She left the courtroom feeling a profound sense of empathy for Mr. Floyd, saying that the prosecution put “a face on a human being to the name of George Floyd.”
Critics of police violence have become quick to denounce anything that smacks of victim-blaming, saying that a flawed past or an unwillingness to submit to police control should not be a death sentence.
As a general rule, the past “bad acts” of victims are not allowed in the courtroom, any more than those of the accused are, to prevent jurors from making judgments based on past behavior rather than the evidence in the case at hand. But there are exceptions, and victims of police violence have been called out for drug use, failure to pay child support and domestic violence and even been compared — unfavorably — to a Boy Scout.
In the Chauvin case, the defense lawyer, Eric J. Nelson, argued that he needed to present Mr. Floyd’s past arrests to show a pattern of behavior. And evidence of Mr. Floyd’s drug use underscored the arguments that Mr. Chauvin was dealing with an unpredictable subject and that the drugs contributed to Mr. Floyd’s death, Mr. Nelson said.
In the case of Mr. Blake, who the authorities say was armed with a knife when Officer Rusten Sheskey shot him in the back last year, the district attorney referenced a history of domestic violence allegations against Mr. Blake at a news conference announcing his decision not to file charges.

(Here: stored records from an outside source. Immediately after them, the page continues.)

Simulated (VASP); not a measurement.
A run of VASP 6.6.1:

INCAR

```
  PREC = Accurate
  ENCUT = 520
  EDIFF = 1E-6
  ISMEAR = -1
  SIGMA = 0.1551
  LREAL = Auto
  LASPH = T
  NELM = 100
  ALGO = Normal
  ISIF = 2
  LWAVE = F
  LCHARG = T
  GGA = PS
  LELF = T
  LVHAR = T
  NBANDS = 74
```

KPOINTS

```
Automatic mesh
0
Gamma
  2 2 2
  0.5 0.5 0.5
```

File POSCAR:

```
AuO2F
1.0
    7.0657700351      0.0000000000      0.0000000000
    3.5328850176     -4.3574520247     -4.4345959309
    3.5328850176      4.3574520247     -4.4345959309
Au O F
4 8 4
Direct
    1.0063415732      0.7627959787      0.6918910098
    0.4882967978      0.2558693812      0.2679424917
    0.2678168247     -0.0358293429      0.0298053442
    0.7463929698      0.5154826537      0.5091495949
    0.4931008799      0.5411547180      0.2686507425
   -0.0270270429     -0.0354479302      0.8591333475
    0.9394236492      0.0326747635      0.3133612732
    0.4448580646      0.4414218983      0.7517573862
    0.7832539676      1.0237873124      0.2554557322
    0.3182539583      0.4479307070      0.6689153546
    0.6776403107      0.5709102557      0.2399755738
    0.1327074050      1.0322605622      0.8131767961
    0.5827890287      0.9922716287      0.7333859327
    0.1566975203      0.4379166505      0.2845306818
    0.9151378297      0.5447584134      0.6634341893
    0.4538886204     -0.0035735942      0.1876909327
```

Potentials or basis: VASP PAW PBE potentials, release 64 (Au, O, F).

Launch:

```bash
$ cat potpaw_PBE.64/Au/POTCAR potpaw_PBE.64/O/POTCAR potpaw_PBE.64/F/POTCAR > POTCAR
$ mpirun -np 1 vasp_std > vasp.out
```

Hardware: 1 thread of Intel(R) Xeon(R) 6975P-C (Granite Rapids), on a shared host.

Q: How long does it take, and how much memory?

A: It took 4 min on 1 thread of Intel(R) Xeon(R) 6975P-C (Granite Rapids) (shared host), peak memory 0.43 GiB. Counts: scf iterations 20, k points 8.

In an email to The New York Times, Michael D. Graveley, the Kenosha County District Attorney, explained that he was attempting to help the public understand why officers would take a domestic abuse call so seriously.
“I agree with those who say no one should ever simply make decisions on use-of-force cases by citing individuals’ prior records or contacts with police,” Mr. Graveley wrote.
But Justin Blake, an uncle, said the portrayal was “racist as hell.”
“He’d rather talk about all these other different crimes that he was accused of but not convicted of,” Justin Blake said. “So he was painting my nephew as this big Black creature guy.”
In cases where officers are charged, what the jury hears about the victim can sway the outcome, said Jared Fishman, a former federal prosecutor.
In the state trial of Michael Slager, the white officer who fatally shot Walter Scott, a Black forklift driver, in the back while he ran away in South Carolina in 2015, defense lawyers called Mr. Scott “out of control.” They alluded to trace amounts of cocaine found in his system, implied that someone with “good intent” would not owe child support, as Mr. Scott did, and evoked testimony that Mr. Scott was dangerous based on a decades-old conviction for carrying a “bludgeon.”
The jury was unable to reach a verdict. The Justice Department then pursued a federal civil rights case, led by Mr. Fishman, in which prosecutors were able to persuade a judge to keep much of that out of any trial. “We destroyed his defense in pretrial hearings,” Mr. Fishman said. Mr. Slager pleaded guilty and is serving a 20-year sentence.
In the Laquan McDonald case, a video showed Laquan, 17, walking away with a knife when Officer Jason Van Dyke fired 16 shots. The defense was allowed to bolster its case with testimony from six witnesses, most of whom worked at a juvenile detention center, about previous incidents that the defense believed showed that Laquan had a “propensity for violence.” The court allowed the testimony even though Mr. Van Dyke was not aware of the incidents at the time of the shooting.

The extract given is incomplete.